Confidence measures for Quartznet predictions

NVIDIA / NeMo

A scalable generative AI framework built for researchers and developers working on Large Language Models, Multimodal, and Speech AI (Automatic Speech Recognition and Text-to-Speech)

https://docs.nvidia.com/nemo-framework/user-guide/latest/overview.html

Apache License 2.0

11.84k stars 2.46k forks source link

Confidence measures for Quartznet predictions #1463

Closed jonaskratochvil closed 3 years ago

jonaskratochvil commented 3 years ago

Hello,

I am interested in getting the word level confidences from Quartznet model. What would be the best approach to obtain some proxy values to word level confidences? Taking the logit sequences and normalizing them by length seems like the most straight forward approach but I am not sure how reliable this would be. Any suggestions or ideas would be appreciated.

janvainer commented 3 years ago

I would also be interested in this

Omarnabk commented 3 years ago

I am interested in this as well. For now, I'm using a simple approach by averaging the confidence score of each letter per word, resulting in a confidence score per word. You can use parlance to get a timestamp per letter with the beam search.

Vishaal-MK commented 3 years ago

I am interested in this as well. For now, I'm using a simple approach by averaging the confidence score of each letter per word, resulting in a confidence score per word. You can use parlance to get a timestamp per letter with the beam search.

How do you get the confidence score of each letter?

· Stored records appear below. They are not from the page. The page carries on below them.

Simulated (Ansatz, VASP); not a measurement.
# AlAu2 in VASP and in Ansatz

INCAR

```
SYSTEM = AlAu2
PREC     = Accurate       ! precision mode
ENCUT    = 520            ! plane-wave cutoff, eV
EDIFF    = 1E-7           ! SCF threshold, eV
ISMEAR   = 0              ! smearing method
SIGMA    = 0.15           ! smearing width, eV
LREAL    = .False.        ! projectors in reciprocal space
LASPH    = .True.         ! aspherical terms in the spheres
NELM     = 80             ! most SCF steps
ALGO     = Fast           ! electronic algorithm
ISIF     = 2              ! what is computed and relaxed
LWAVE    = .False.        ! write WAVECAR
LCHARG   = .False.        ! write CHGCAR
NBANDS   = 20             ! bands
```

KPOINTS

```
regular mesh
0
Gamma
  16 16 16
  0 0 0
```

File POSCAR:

Omarnabk commented 3 years ago

I am interested in this as well. For now, I'm using a simple approach by averaging the confidence score of each letter per word, resulting in a confidence score per word. You can use parlance to get a timestamp per letter with the beam search.

How do you get the confidence score of each letter? averaging the score config score per letter

titu1994 commented 3 years ago

We don't support this yet, but we will let you know if we add support in the future.